The image description for Visicalc says : "Screenshot of VisiCalc, the first spreadsheet.", however there are two other software products mentioned before Visicalc and have the word spreadsheet in their description. Perhaps a better image description would be required ? Or something more clear ? Signing to enable archiving. TNXMan 13:11, 25 March 2010 (UTC)[reply]

It is not only confusing - it is WRONG!. The first spreadsheet was in fact created in 1974 at ICI Mond Division, in the UK on an IBM mainframe. It was known as "The Works Records System" and had rows, columns and formulae - all designed and entered by non programmers. It ran for 21 years until 2001. Formulae could not get accidntally overtyped (as they can with Visicalc/Lotus 1-2-3 and EXCEL etc) and there were many other superior technical innovations including automatic summations over time periods, database archiving, security, mult-user mode (as standard), The system may well have also been the first to use advanced just-in-time code snippet concatenation and control table techniques etc. The reason none of this is included in the Wikipedia article is Wikipedia's policy of "no original research" (which it seems excludes testimony from all relevant personnel involved - which seems a little extreme and results in many falsehoods being left unchallenged). The original ("status quo") claims are thus disemminated even more widely - through the very medium that seeks to educate the world. The (now archived) edit history of this article covers the systematic deletion of all of the relevant text and links to external sources for this information (see the youtube video "The true history of spreadsheets") for my recent testimonyken (talk) 09:16, 21 May 2010 (UTC)[reply]

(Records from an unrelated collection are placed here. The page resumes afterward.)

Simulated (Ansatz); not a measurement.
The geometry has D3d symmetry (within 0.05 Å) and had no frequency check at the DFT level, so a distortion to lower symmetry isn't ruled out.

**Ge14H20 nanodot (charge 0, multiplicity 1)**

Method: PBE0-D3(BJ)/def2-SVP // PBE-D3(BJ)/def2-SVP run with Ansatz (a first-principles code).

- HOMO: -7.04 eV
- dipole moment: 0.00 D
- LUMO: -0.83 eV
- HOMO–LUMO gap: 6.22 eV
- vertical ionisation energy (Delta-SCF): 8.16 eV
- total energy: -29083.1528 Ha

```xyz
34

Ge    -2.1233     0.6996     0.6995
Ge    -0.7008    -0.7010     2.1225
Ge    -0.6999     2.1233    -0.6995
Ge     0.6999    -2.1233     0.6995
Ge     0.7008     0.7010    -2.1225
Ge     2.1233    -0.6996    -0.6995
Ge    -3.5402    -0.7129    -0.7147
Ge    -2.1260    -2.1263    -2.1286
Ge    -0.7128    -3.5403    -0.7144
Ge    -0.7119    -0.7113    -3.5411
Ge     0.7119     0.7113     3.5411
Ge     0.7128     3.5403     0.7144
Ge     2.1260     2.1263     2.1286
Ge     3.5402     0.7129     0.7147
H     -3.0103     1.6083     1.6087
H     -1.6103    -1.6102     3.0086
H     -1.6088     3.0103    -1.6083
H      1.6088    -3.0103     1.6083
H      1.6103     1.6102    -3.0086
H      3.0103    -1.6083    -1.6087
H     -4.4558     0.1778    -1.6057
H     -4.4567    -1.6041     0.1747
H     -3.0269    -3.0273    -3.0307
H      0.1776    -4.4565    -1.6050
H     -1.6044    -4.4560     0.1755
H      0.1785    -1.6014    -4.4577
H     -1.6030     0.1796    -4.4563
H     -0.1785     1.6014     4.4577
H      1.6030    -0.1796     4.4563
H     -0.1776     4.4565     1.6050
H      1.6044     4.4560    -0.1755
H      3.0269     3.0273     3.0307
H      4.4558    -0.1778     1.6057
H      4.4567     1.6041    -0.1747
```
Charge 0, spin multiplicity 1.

Ken, please don't think that I'm trying to systematically remove your contributions to Wikipedia, most of which seem to be constructive and valuable. However, you are aware of Wikipedia's OR policy (and I assume that you understand it): if you want to publish your point of view, you'll have to do it in a medium that qualifies as a verifiable source (blogs, videos on youtube, etc. usually don't fall into this category), and you'll have to get someone else than you to add it to an article (if you do it yourself, it will get reverted). Remember that Wikipedia is not the right place to "uncover the truth". – Adrianwn (talk) 11:54, 21 May 2010 (UTC)[reply]
I couldn't have put it better myself - "Wikipedia ...not a place to uncover the truth". Even if I published in a "verifiable source" my additions would, no doubt, be deleted under the other Wikipedia rule of "no self published material".